Back in 2002 I realized that having libcurl not do SSL server verification by default basically meant that everyone writing libcurl apps would inherit that flaw, simply because most people always just let the defaults remain unless they really have to read up on what something does and then modify them. If things work, things will just remain. So when we shipped libcurl 7.10 on the first of October that year, libcurl started verifying server certs by default.
Fast forward about ten years.
Surely SSL clients everywhere now do the right thing?
One day a couple of months ago, I was referred to this bug report for the pyssl module in Python which identifies that it doesn’t verify server certs by default! The default SSL handler in Python doesn’t verify the certificate properly. It makes all python programs that use this without special attention vulnerable for man in the middle attacks.
So let’s look at the state of another popular language: PHP. A plain standard PHP program opens a ssl:// or tls:// stream. Unless the author of said program knows and understands these things, it too runs without verifying server certs. If a program instead decides to use the PHP/CURL binding for HTTPS or similar, it will use libcurl’s default which verifies it (as I explained above).

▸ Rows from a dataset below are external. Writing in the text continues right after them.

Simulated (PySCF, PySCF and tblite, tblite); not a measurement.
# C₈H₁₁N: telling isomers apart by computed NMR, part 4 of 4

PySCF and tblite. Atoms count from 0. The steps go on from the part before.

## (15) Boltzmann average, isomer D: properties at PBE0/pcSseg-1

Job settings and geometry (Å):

But not everything is gloomy. Some parts of our community have decided to do the right thing:
I was told (and proven) that Ruby now does the right thing, but I don’t know how recent that is and thus how many older Ruby programs that suffer.
The same problem existed with perl’s major HTTPS using module, the LWP, for a very long time. The perl camp however already modified LWP to do verification by default with the release of libwww-perl 6.00, released in March 2011.
Side-note: in the curl project we make it easy for everyone on the Internet to use Firefox’s excellent CA cert bundle to verify server certs by providing the Firefox CA cert collection converted to PEM – the preferred format for OpenSSL, GnuTLS and others.
Even today, lots and lots of applications and scripts will remain insecure – even though they probably think they’re fairly safe when they switch to a HTTPS or SSL using protocol – Â and might be subject for man-in-the-middle attacks without even being able to spot it. I think it is pretty sad.
One thought on “SSL verification still often disabled”
One of the obstacles for using SSL verification, is that it is (was) often costly to get your certificate signed by a CA that is trusted by the majority of browsers; I believe some services used self-signed certificates simply because they were free.
The situation is improving though: I know that at least at startssl.com, you can get a basic certificate (that is trusted by major browsers) for free. Cacert.org is a good example of how the community can organize a CA; unfortunately, it is not included by default (except perhaps in Debian?).